4. Where, upon hearing, the people's court finds out that a labour contract is contrary to a collective

agreement or the laws on labour; or that a collective agreement is contrary to the laws on labour, it shall

declare the labour contract or collective agreement to be partially or wholly invalid.

The rights, obligations and interests of the parties recorded in a labour contract or a collective agreement

which is declared invalid shall be dealt with in accordance with law.

5. The Government shall make detailed provisions for dealing with the consequences of the cases where a

labour contract or a collective agreement is declared invalid as stipulated in clause 3 of article 29, clause 3

of article 48 and clause 4 of this article."
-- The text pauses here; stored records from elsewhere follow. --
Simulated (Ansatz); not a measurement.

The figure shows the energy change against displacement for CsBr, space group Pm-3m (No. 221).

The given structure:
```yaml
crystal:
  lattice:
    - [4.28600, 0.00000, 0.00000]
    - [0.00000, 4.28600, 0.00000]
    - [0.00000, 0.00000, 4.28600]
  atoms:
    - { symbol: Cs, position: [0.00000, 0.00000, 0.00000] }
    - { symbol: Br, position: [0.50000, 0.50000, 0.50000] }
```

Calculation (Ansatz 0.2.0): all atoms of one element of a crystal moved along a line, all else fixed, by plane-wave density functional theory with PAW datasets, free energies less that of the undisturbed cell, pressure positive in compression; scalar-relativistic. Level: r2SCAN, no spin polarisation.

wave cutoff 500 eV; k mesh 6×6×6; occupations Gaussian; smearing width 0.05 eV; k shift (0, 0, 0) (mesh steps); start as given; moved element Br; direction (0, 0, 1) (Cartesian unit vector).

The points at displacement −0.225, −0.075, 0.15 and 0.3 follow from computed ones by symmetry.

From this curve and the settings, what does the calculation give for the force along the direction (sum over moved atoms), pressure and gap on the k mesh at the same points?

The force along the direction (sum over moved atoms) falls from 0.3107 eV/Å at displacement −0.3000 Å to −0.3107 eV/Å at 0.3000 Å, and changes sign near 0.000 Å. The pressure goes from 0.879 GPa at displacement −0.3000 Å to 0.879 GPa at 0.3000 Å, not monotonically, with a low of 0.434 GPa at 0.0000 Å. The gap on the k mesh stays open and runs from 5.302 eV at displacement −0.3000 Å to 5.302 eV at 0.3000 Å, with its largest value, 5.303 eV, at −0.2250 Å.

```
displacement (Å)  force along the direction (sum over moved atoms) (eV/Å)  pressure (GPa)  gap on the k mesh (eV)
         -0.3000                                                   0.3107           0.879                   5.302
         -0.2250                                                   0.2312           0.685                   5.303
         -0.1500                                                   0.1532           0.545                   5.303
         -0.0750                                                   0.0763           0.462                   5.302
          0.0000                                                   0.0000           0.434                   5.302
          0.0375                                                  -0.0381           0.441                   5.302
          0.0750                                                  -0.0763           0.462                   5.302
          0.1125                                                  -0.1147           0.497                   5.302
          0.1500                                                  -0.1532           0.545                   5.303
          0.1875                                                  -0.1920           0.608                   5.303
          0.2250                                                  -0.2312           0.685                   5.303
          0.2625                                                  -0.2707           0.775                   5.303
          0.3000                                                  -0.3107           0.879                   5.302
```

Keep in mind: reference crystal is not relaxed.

47. To make amendments of and additions to article 167 as follows:

"Article 167

1. The time limitations for requesting resolution of an individual labour dispute calculated from the date on

which each disputing party claims that its rights and benefits have been violated shall be stipulated as

follows:

(a) One year in respect of labour disputes stipulated in sub-clauses a, b and c of clause 2 of article 166;

(b) One year in respect of disputes stipulated in sub-clause d of clause 2 of article 166;

(c) Three years in respect of disputes stipulated in sub-clause dd of clause 2 of article 166;

(d) Six months in respect of other labour disputes.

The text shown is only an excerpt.